He also challenged social mores, bringing a new voice in the 1960s, at a time when the government banned the Beatles fearing it would corrupt the country’s youth. 

Israelis, aware of the freewheeling movements sweeping the rest of the world, were ready, says radio personality and music journalist Liron Teeni.

“With only one TV station, a few radio stations, we all gathered around the ‘campfire’ to see Arik … who came in bigger than anything, with songs that focused on the language, on the Israeli character,” Mr. Teeni says. 

In the 1970s, Mr. Einstein forged a new sound for a generation disillusioned by the wars and conservatism of their “pioneering” parents. With new waves of Sephardi immigrants – Jews from Arab countries – often marginalized by the dominant Ashkenazi Jews from Europe, ethnic and social tensions boiled. While Einstein's roots were Ashkenazi, his music was highly critical of such social injustice.
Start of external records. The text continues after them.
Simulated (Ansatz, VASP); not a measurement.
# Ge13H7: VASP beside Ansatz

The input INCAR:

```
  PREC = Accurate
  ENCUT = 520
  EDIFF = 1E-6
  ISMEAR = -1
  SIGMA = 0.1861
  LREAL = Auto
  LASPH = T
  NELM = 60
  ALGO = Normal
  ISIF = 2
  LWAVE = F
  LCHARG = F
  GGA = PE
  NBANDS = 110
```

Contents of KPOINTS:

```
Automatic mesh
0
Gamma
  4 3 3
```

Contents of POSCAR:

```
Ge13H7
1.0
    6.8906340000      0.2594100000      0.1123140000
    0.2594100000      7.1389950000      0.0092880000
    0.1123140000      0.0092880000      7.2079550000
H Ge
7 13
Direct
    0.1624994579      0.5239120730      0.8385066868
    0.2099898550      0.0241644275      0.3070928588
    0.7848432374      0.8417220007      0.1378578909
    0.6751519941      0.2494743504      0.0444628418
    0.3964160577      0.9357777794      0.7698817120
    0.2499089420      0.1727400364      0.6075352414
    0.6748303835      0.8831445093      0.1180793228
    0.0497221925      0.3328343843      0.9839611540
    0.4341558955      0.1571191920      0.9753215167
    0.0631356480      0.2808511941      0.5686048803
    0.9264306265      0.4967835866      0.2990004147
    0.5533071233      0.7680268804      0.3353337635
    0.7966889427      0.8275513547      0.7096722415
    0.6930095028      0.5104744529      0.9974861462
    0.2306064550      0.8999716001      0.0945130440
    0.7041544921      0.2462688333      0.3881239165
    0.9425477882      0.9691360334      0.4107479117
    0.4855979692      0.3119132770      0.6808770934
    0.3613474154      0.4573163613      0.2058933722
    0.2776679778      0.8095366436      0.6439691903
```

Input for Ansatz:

He also sang of simpler things – family, relationships, and an indefinable love for the land and its people. One of his most popular hits, "Ouf Gozal" (Fly away, young chick) speaks of children leaving the nest – but perhaps also a young country growing up.

In the 1980s, as the country moved toward capitalism, and the right-wing and religious establishment would come to gain an unprecedented political influence, Einstein withdrew from the public eye but continued producing albums and was still the most widely played singer in Israel as of 2010, at age 71.

"... we sang along with him: 'You and I will change the world,'" wrote Ms. Collins for the Jerusalem Post. "And if he did not change the entire world, he certainly helped shape Israel and make it a better place."